## a bootstrap likelihood approach to Bayesian computation

Posted in Books, R, Statistics, University life with tags , , , , , , , , on October 16, 2014 by xi'an

This paper by Weixuan Zhu, Juan Miguel Marín [from Carlos III in Madrid, not to be confused with Jean-Michel Marin, from Montpellier!], and Fabrizio Leisen proposes an alternative to our 2013 PNAS paper with Kerrie Mengersen and Pierre Pudlo on empirical likelihood ABC, or BCel. The alternative is based on Davison, Hinkley and Worton’s (1992) bootstrap likelihood, which relies on a double-bootstrap to produce a non-parametric estimate of the distribution of a given estimator of the parameter θ. Including a smooth curve-fitting algorithm step, for which not much description is available from the paper.

“…in contrast with the empirical likelihood method, the bootstrap likelihood doesn’t require any set of subjective constrains taking advantage from the bootstrap methodology. This makes the algorithm an automatic and reliable procedure where only a few parameters need to be specified.”

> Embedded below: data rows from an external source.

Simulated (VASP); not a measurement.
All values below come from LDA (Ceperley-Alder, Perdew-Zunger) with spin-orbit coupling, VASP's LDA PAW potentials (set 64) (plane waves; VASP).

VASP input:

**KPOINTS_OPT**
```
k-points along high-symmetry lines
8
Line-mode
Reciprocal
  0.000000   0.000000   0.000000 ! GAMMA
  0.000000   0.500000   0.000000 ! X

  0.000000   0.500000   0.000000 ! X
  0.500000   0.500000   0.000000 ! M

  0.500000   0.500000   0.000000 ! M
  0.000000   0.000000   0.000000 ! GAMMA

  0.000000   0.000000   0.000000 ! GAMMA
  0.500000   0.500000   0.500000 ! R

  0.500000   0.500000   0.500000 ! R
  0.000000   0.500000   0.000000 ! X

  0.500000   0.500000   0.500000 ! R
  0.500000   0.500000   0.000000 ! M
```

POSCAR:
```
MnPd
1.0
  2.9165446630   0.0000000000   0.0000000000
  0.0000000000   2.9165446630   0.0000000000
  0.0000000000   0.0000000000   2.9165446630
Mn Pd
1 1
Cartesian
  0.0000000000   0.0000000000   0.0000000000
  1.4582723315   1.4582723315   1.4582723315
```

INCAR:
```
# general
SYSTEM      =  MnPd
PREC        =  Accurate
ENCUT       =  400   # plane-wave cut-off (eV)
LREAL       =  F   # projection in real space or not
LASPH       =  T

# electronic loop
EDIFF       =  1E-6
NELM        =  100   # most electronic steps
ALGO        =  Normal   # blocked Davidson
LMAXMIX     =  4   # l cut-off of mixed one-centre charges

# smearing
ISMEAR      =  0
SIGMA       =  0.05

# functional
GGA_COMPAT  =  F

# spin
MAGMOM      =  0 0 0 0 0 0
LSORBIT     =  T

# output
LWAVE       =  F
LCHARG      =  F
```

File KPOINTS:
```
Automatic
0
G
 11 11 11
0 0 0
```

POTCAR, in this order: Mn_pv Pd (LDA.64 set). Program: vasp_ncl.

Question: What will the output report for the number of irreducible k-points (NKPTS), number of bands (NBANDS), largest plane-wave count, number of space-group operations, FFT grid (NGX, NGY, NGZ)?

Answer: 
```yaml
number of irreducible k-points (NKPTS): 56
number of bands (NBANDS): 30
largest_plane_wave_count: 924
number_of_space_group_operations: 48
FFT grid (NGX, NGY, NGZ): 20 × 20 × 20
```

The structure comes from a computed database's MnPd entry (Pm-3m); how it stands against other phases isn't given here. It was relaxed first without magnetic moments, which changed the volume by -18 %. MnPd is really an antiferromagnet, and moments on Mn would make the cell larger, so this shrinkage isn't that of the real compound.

The spirit is indeed quite similar to ours in that a non-parametric substitute plays the role of the actual likelihood, with no correction for the substitution. Both approaches are convergent, with similar or identical convergence speeds. While the empirical likelihood relies on a choice of parameter identifying constraints, the bootstrap version starts directly from the [subjectively] chosen estimator of θ. For it indeed needs to be chosen. And computed.

“Another benefit of using the bootstrap likelihood (…) is that the construction of bootstrap likelihood could be done once and not at every iteration as the empirical likelihood. This leads to significant improvement in the computing time when different priors are compared.”

This is an improvement that could apply to the empirical likelihood approach, as well, once a large enough collection of likelihood values has been gathered. But only in small enough dimensions where smooth curve-fitting algorithms can operate. The same criticism applying to the derivation of a non-parametric density estimate for the distribution of the estimator of θ. Critically, the paper only processes examples with a few parameters.

In the comparisons between BCel and BCbl that are produced in the paper, the gain is indeed towards BCbl. Since this paper is mostly based on examples and illustrations, not unlike ours, I would like to see more details on the calibration of the non-parametric methods and of regular ABC, as well as on the computing time. And the variability of both methods on more than a single Monte Carlo experiment.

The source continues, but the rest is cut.